The Institute's Seed Fund supported researchers to develop a Lab on Chip (LOC) sensor to measure Phosphate. The LOC technology revolutionizes how Phosphate is measured in the field and has applications for aquaculture, agricultural runoff, and coastal water monitoring applications. The technology is being commercialized by Dartmouth Ocean Technologies with first products deployed on the COVE Stella Maris and scheduled for an Ocean Supercluster project with Innovasea.
The Institute's Seed Fund supported researchers to develop a novel Graphene-based coating to make antifouling paints for commercial ships more efficient, more durable, and more sustainable, thus improving ocean health and reducing greenhouse gas emissions from the ships. The coating technology is being commercialized by Graphite Innovation and Technologies and will be applied to commercial vessels in a funded Ocean Supercluster project with Horizon Maritime and Transport Canada.
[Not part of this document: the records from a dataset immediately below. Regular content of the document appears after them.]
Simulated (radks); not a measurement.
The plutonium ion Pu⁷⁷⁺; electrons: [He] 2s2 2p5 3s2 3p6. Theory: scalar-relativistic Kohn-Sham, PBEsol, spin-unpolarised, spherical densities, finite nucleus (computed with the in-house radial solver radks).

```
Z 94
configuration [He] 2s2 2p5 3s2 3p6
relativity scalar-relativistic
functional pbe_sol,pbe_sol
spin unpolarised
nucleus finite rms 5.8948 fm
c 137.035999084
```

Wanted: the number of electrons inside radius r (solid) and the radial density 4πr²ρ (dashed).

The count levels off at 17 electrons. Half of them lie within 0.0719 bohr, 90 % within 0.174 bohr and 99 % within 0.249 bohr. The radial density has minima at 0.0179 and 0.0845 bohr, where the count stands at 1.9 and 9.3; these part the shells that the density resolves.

The Institute’s Large Research Program "Improving Sustainability & Mitigating the Challenges of Aquaculture" helped develop many science and technology outcomes, including the opportunity to use oil made from marine algae grown in tanks to replace wild-caught fish as a key feedstock in salmon farming. This allows salmon aquaculture to be more sustainable and scale faster by reducing the pressure on other fish stocks for feed. The Institute’s researchers are collaborating with Mara Renewables to bring this technology to market.